Between returning from holiday travels and preparing for my folks to visit this weekend, it never even occurred to me. Sometime after my folks left I suddenly remembered and gasped “I forgot to make black-eyed peas!” My husband just shrugged. Oh well, no big. We had food to eat and did not go hungry. But I did kind of miss them once I realized it. Perhaps I’ll pick some up to make before the week is out. Here’s the recipe I have used most often in past years from my 1989 Betty Crocker cook book:

Hoppin’ John

  • 2 cups water
  • 1 cup black-eyed peas
  • 2 ounces salt pork, diced, OR 3 slices bacon, cut up
  • 1 medium onion, chopped (about 1/2 cup)
  • 1 cup uncooked regular rice
  • 1 1/2 teaspoons salt

Heat water and beans to boiling in 3-quart sauce-pan. Boil 2 minutes: remove from heat. Cover and let stand 1 hour.

Add enough water to beans to cover if necessary. Heat to boiling; reduce heat. Cover and simmer until tender, 1 to 1 1/2 hours (do not boil or beans will burst).

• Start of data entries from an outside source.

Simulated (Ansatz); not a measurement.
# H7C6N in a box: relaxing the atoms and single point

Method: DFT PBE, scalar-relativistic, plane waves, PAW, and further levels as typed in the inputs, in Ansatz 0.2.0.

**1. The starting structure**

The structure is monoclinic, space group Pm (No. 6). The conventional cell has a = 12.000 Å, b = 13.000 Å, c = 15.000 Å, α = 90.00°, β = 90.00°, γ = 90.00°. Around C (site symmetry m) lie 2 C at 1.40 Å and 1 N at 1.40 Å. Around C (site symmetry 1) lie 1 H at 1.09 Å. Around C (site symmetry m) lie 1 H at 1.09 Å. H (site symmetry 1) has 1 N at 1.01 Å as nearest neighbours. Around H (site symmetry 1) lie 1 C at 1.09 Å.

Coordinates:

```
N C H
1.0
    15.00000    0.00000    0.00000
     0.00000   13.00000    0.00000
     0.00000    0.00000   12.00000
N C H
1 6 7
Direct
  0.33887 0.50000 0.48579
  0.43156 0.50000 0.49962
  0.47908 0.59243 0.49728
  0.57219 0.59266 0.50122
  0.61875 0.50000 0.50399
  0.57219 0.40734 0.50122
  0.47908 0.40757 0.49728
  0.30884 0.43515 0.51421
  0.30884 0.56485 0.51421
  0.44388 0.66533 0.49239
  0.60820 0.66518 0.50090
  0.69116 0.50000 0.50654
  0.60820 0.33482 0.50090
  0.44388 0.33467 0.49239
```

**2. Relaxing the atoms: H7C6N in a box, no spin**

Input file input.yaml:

Drain beans, reserving liquid. Cook salt pork in 10-inch skillet until crisp; add onion. Cook and stir until onion is tender. Add enough water to bean liquid, if necessary, to measure 2 cups. Add bean liquid, salt pork, onion, rice and salt to beans in 3-quart saucepan. Heat to boiling stirring once or twice; reduce heat. Cover and simmer 14 minutes (Do not lift cover or stir.). Remove from heat. Fluff with fork; cover and let steam 5 to 10 minutes. About 5 servings.

This makes a good meal with cornbread and perhaps some salad. It’s not a bad way to start off the year. :-) I remember another food tradition I learned of when we lived in Hawaii – consuming Ahi, a type of tuna. Do you have any traditions for bringing in the new year?